Students in a Pennsylvania school district are learning more about George Orwell’s novel 1984 than they had expected.

No, they’re not being subjected to “a boot stamping on a human face, forever” — the bottom line of Orwell’s bleak techno-totalitarian dystopia — but they sure have gotten an unexpected taste of the telescreen in every room.

The Lower Merion School District says it intended no such thing when it handed out webcam-equipped laptops to 1,800 students. It says that the only purpose of its ability to switch on the cams remotely was to help track lost or stolen laptops.

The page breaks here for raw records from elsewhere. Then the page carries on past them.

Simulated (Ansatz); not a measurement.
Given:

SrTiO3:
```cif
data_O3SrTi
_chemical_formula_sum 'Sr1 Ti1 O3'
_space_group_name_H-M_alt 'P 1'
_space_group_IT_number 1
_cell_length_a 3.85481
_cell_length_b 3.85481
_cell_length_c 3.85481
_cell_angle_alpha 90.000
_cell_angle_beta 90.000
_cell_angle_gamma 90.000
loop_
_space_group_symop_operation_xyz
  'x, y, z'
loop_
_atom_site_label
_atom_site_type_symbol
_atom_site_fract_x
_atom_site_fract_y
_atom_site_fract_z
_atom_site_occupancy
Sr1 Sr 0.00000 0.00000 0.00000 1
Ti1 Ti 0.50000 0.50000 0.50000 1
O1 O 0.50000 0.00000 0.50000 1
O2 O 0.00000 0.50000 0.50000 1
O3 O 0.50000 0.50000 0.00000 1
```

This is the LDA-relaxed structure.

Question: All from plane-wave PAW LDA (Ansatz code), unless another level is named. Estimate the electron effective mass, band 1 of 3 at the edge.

But Blake Robbins, a student at Harriton High, found out different. According to a class action lawsuit against the district, assistant principal Lindy Matsko confronted him about a bad deed he had allegedly done at home. As proof, Matsko pointed to an image on the laptop taken by the webcam. Matsko thought it showed Blake taking drugs. Blake says he had simply been eating Mike & Ike candies. Nor had he reported a lost laptop.

What exactly happened with these webcams will be thrashed out in court. It’s also being investigated by the FBI. But the district admits it never told anybody that it could operate the webcams remotely.

The kicker is this: Kids at the school had just read Orwell’s novel. I guess they’ll remember it better now.

This is Common Sense. I’m Paul Jacob.